To distinguish between URIs, namespaced names (abbreviated URIs), anonymous nodes, and literal values, I used the following common convention:
- Full URIs are enclosed in angle brackets.
- Namespaced names are written plainly, but their colons give them away.
- Anonymous nodes are written like namespaced names, but in the reserved "_" namespace with an arbitrary local name after the colon.
- Literal values are enclosed in quotation marks.
You should take a moment to try to visualize what graph is described by the table. Picture arrows between nodes.
There is one blank node in this example, :anon123. What we know about this resource is that it is the author of <urn:isbn:0143034650> and it has the name Lawrence Lessig. Because no global name is used for this resource, we can't really be sure who we're talking about here. And, if we wanted to say more about whatever is denoted by :anon123, we would have to do it in this very RDF document because we would have no way to refer to this particular Lawrence Lessig outside of the document.
Literal values can be optionally adorned with one of two pieces of metadata. The first is a language tag, to specify what language the raw text is written in. The language tag should be viewed as a vestige of how RDF was used in the early days. Today it is an ugly hack. You may see “ "chat"@en ”, the literal value “chat” with an English language tag, or “ "chat"@fr ”, the same with the French language tag.
Alternatively, a literal value can be tagged with a URI indicating a datatype. The datatype indicates how to interpret the raw text, such as as a number, a URI, a date or time, etc. Datatypes can be any URI, although the datatypes defined in XML Schema are used by convention. The notation for datatypes is often the literal value in quotes followed by two carets, followed by the datatype URI (possibly abbreviated):
Datatypes
"1234" This is an untyped literal value. No datatype. "1234"^^xsd:integer This is a typed literal value using a namespace. "1234"^^<http://www.w3.org/2001/XMLSchema#integer> The same with the full datatype URI.
Datatypes are a bit tricky. Let's think of the datatype for floating-point numbers. At an abstract level, the floating-point numbers themselves are different from the text we use to represent them on paper. For instance, the text “5.1” represents the number 5.1, but so does “5.1000” and “05.10”. Here there are multiple textual representations — what are called lexical representations — for the same value. A datatype tells us how to map lexical representations to values, and vice versa.
The semantics of RDF takes language tags and datatypes into account. This means two things. First, a literal value without either a language tag or datatype is different from a literal with a language tag is different from a literal with a datatype. These four statements say four different things and none can be inferred from the others:
Literal Semantics
#john foaf:name "John Jones" John's name is a lanaguage-less, datatype-less raw text value. #john foaf:name "John Jones"@en John's name, in English, is John Jones. #john foaf:name "Jacque Jones"@fr John's name, in French, is Jacque Jones. #john foaf:name "John Jones"^^xsd:string John's name is a _string_.
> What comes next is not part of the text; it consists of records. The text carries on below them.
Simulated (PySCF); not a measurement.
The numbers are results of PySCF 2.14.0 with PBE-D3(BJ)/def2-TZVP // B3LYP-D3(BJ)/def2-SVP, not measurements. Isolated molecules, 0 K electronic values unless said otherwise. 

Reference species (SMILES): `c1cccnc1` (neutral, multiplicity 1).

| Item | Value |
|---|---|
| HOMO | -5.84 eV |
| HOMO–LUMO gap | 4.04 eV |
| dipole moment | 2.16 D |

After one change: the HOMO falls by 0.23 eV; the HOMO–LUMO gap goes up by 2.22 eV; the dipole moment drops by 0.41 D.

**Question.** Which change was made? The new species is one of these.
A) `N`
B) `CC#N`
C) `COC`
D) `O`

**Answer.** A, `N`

So, an untyped literal with or without a language tag is not the same as a typed literal. The second part of the semantics of literals is that two typed literals that appear different may be the same if their datatype maps their lexical representations to the same value. The following statements are equivalent (at least for an RDF application that has been given the semantics of the XSD datatypes):
Datatype Semantics
#john ex:age "10"^^xsd:float #john ex:age "10.000"^^xsd:float
These mean John's age is 10. That is, the textual representation of the number is besides the point and is not part of the meaning encoded by the triples. Note that if the float datatype were not specified, the triples would not be inherently equivalent, and the textual representation of the 10 would be maintained as part of the information content.
Unlike the rule for URIs stating that they are global, local identifiers used to name blank nodes are explicitly not global. A local bnode identifier used in two separate documents can refer to two things. Still, however, the identifier itself is arbitrary, and the actual identifier used in any particular case is not a part of the information content of the document.
Anonymous nodes are often used to avoid having to assign people URIs, as in the example above. They're also often used in representing more complex relations:
Blank Nodes for Complex Relations
taubz:me ex:hasName _:anon234 _:anon234 ex:firstName "Joshua" _:anon234 ex:middleName "Ian" _:anon234 ex:lastName "Tauberer"
Here the anonymous node was used as an intermediate step in the relation between me and the parts of my name. The node represents my name in a structured way, rather than using a single opaque literal value "Joshua Ian Tauberer". RDF only allows binary relations, so it's necessary to express many-way relations using intermediate nodes, and these nodes are often anonymous.
In this section, we describe two standard ways of writing out RDF. Because RDF is the abstract graph-like model, we call these written formats serialization syntaxes for RDF.
<a name="Notation 3"> </a>
Notation 3 (“N3”), or the subset called Turtle, is a de facto standard for writing out RDF. It is not a W3C standard, but it is widely deployed, commonly used in email discussions between SemWeb developers, and the most important RDF notation to understand because it most clearly captures the abstract graph.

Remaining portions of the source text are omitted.